Mayfield, KY, reporter single-handedly covers tornado-ravaged town
MAYFIELD, Ky. — Tucked into corner seating at the town’s coffee shop, Taylor Shea West introduced herself to the woman sitting across from her she was about to interview.
She didn’t have to. Heather Nesler already knew West.
In fact, Nesler knows her mom and first met West when she was little.
That kind of thing isn’t uncommon for West, a Mayfield native who now works as a newspaper reporter covering her hometown.
“It’s a small town,” Nesler said, smiling.
“It is,” West agreed.
It’s also one wrestling with a big problem — how to rebuild after a deadly Dec. 10 tornado wiped out huge swaths of the town.
West, 23, was finishing up her second week at The Mayfield Messenger — her first full-time journalism job — when the twister tore through the town of 10,000, taking with it the lives of 24 fellow Graves County residents and many of its buildings, including the newspaper office West had barely settled into.
The twice-a-week paper has a small news staff: There’s Areia Hathcock, the general manager who keeps things organized, and Taylor, the boots-on-the-ground news reporter.
They face a herculean task: Serving as the eyes and ears of a community desperate for information and good news — even as they cope personally with the aftermath of the destruction.

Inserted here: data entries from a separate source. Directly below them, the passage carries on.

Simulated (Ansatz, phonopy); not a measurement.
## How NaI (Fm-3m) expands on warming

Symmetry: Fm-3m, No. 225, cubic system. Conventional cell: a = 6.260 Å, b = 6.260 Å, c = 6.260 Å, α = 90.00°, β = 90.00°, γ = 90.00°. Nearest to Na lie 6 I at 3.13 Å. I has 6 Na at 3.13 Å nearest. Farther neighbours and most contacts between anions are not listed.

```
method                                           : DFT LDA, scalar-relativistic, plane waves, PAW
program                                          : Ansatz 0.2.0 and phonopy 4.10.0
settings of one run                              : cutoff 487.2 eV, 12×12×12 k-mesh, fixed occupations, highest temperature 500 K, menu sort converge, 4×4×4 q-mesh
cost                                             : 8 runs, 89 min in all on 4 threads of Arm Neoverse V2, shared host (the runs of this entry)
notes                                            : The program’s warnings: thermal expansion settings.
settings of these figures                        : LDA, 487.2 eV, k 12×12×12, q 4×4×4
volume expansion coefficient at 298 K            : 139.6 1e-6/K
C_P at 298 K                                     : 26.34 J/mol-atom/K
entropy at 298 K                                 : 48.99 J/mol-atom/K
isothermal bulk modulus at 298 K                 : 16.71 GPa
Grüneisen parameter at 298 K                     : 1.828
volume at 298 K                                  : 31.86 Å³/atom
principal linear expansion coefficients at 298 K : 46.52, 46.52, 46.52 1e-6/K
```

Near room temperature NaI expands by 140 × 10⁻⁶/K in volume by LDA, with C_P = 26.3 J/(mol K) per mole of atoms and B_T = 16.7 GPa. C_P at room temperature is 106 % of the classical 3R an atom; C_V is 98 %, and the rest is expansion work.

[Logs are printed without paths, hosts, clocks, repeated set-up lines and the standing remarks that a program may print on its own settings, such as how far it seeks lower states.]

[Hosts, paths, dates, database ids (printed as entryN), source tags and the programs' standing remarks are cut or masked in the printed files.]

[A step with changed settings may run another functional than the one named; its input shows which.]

They were there when journalists from around the country descended on the Western Kentucky town to put newly houseless residents on camera and captured awe-inspiring photos of the rubble.
The difference is they still remain long after other media have gone, telling the stories of a community still trying to chart its course of recovery.
‘A Mayfield native is who needs to tell the story’
Walk through downtown Mayfield, and every turn reveals a tattered landmark.
When the world awoke Dec. 11 to images of the toppled clocktower on the county courthouse, it quickly became a symbol of the EF-4 twister’s destructive power.
But to West, it’s where she tagged along to work with her mother as a child. Catty-corner across the intersection was the Hall Hotel, where West learned to parallel park.
“I’m glad that I get to be here,” West said. “I feel like that’s why I got this job. It all works out in the end, I guess, the way it’s supposed to, and I feel like a Mayfield native is who needs to tell the story.”
“There’s still people here picking up the pieces, and I think someone local and someone that actually shares that grief with them on some level needs to do the reporting.”
‘Our paper was all that people had’
Like a lot of young people from small towns, West wanted to move away from home after graduating from Murray State University in the spring of 2021. She saw herself living and working in Chicago, and was “applying for jobs like crazy.”
But one of West’s journalism professors recommended her to Hathcock for the job at the Messenger, and so she decided to stay put.
Her first day at her first full-time newspaper was Dec. 2.
The tornado hit eight days later, at 9:46 on a Friday night.
Hathcock, who lives in an adjacent county, learned The Mayfield Messenger building had been damaged after someone sent her a photo.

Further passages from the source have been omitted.